This example shows how to implement a speech compression method using the EngeeDSP library functionality. This example implements linear prediction coding (LPC), which is a technique used primarily in audio and speech processing to represent the spectral envelope of a digital speech signal in a compressed form using linear prediction model information. The model implements LPC analysis and synthesis of the speech signal.

In the analysis section, the reflection coefficients are extracted from the signal and used to calculate the residual signal.

In the "synthesis" section, the signal is reconstructed using the residual signal and reflection coefficients.

The residual signal and reflection coefficients require fewer bits to encode than the original speech signal.

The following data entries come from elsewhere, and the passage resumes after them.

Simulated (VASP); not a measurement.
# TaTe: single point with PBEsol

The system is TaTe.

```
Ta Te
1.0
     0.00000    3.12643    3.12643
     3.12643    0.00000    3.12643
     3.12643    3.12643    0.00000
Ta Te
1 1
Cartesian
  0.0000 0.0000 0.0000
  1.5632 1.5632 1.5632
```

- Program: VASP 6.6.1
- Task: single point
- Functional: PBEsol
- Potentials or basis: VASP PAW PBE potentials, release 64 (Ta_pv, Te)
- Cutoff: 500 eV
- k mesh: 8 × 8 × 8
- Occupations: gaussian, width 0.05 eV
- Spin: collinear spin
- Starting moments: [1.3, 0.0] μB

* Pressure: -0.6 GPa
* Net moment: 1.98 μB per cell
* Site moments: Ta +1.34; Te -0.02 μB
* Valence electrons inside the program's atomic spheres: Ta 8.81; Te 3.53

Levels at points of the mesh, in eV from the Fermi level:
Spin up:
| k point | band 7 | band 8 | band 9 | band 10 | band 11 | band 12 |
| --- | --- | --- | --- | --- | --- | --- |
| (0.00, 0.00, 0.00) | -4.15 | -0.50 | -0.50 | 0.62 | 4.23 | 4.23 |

Connecting libraries, declaring input data

Connecting libraries

In [ ]: 
Pkg.add(["WAV"])
In [ ]: 
using .EngeeDSP;
using  Plots;
plotlyjs();
using WAV;
using Base64;

Declaring variables

In [ ]: 
sample = 80;
var_load = load_audio();
step = EngeeDSP.step;
In1 = step( var_load, "$(@__DIR__)/check_signal.wav", sample );

Declaring LPC data structures and functions

In this model, the speech signal is divided into frames of size 80 samples with an overlap of 160 samples.

Each frame is processed by a Hamming window.

Tenth order autocorrelation coefficients are found and then from the autocorrelation coefficients the reflection coefficients are calculated using Levinson-Durbin algorithm. The original speech signal is passed through an analysing filter, which is a null filter with coefficients equal to the reflection coefficients obtained above. The output of the filter is the residual signal. This residual signal passes through the synthesis filter, which is the inverse of the analysis filter.

The output of the synthesis filter is the original signal.

In [ ]: 
mutable struct LPCAnalysisAndSynthesisOfSpeech
    obj_Pre_Emphasis
    obj_Overlap_Analysis_Windows
    obj_Window
    obj_Autocorrelation
    obj_Levinson_Durbin
    obj_Time_Varying_Analysis_Filter
    obj_Pad
    obj_FFT
    obj_MathFunction1
    obj_RC_To_InvSine
    obj_5_bit_Quantizer
    obj_6_bit_Quantizer
    obj_Inv_Sine_to_RC
    obj_Time_Varying_Synthesis_Filter
    obj_De_emphasis_Filter
    function LPCAnalysisAndSynthesisOfSpeech()
        new(
        DescretFIRFilter("Dialog parameters","Direct form",[1, -.95],"Columns as channels",0,false,"None"),
        Buffer(160,80,0),
        WindowFunction("Apply window to input","Hamming","Symmetric"),
        Autocorrelation("Biased",10),
        LevinsonDurbin("A and K",false,true),
        DescretFIRFilter("Input port","Lattice MA","Columns as channels",0,false,"None"),
        EngeeDSP.Pad("Columns","Specify via dialog",0,"User-specified",256,"End","None"),
        EngeeFFT("Auto",false,false,true),
        MathFunction("reciprocal","Exact","auto"),
        TrigonometricFunction("asin","auto",false),
        Quantizer(0.1,false),
        Quantizer(0.03125,false),
        TrigonometricFunction("sin","None","auto"),
        AllpoleFilter("Input port","Lattice AR","Columns as channels",0),
        AllpoleFilter("Dialog parameters","Direct form",[1 , -.95],"Columns as channels",0)
        )
    end
end

Adjusting the LPC parameters.

In [ ]: 
function setup(obj::LPCAnalysisAndSynthesisOfSpeech,In1)
    Pre_Emphasis_set = EngeeDSP.setup(obj.obj_Pre_Emphasis,In1)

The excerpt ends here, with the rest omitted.